Earth to sky unites four artists who strive for transformative experiences when making art, both for themselves while creating in the studio and for their viewing audience, who see and reflect on the fruits of their labors and vision. The beauty and chaos of the natural world around us serve as stepping stones for each artist, unlocking deeper states of mind and an openness to more infinite spatial and psychological realms than we are generally privy to in day-to-day life.
Leaning towards complete abstraction, Angela China employs a multitude of unconventional tools and means to conjure paintings that suggest land, water, and sky, while still remaining non-representational at their core. Heavy applications of oil paint and pigment are followed by rounds of removal and rebuilding until the right poetry stops China in her tracks, telling her the work is done.
A like mind, Yehong Mao attempts to harness the nebulous energy of the cosmos in paintings that meld this energy with more earthly delights like flowers and waterfalls. Her visionary language and sensibility acquiesce to moments of representation, making these interjections feel meaningful as they drift in and out of focus like fireflies or strange portals into another universe.

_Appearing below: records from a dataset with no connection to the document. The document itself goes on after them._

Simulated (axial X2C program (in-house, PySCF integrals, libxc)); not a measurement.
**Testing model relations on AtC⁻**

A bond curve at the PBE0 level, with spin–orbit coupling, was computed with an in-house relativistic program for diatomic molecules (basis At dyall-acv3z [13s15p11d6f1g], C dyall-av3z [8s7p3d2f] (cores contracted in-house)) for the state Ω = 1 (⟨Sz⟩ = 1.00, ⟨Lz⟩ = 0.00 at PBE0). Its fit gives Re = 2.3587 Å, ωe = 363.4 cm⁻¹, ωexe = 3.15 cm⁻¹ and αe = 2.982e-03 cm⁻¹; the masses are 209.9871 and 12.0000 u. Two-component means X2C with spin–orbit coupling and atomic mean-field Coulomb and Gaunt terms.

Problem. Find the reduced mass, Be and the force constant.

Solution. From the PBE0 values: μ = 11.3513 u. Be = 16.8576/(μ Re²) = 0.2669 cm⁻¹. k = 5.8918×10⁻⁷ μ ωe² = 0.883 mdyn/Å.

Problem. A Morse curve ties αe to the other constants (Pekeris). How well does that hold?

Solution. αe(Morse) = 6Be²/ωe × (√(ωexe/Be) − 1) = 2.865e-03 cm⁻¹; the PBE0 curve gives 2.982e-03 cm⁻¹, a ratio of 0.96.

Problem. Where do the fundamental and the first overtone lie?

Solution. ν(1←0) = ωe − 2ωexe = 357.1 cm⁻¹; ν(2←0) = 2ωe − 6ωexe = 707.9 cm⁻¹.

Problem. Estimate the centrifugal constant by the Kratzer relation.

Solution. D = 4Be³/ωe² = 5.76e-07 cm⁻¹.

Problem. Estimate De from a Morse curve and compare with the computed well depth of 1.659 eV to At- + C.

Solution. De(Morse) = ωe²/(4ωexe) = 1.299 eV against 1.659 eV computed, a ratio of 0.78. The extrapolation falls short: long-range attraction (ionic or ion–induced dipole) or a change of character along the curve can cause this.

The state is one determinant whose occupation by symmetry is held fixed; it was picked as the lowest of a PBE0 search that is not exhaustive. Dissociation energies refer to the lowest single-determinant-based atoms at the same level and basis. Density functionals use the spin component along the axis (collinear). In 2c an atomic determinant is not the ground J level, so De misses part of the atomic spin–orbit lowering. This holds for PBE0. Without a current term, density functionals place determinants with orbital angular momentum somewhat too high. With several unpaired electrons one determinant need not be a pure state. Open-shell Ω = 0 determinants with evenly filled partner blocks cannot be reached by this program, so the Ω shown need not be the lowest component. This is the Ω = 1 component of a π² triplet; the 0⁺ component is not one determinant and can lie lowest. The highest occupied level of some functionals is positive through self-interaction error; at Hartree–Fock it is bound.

In rich cerulean blues and tints of white, Loren Erdrich portrays mythological humanlike forms and enchanted forests that have been softened and diffused, allowing them to form in the sky like apparitions. Figures hover and glow, some flying with cascading wings, and inverted silhouettes of trees and branches bring to mind X-rays of our waking life dissolved into a dream.
Rob Ober approaches the great unknown through painting. His figurative and narrative explorations seek to capture something ineffable while also channeling a healthy dose of humor and pathos. The artist’s recent shift to oil paint from acrylic has infused his scenes with a lush painterly touch and feel, informed equally by history and the hallucination of letting go fully in the studio.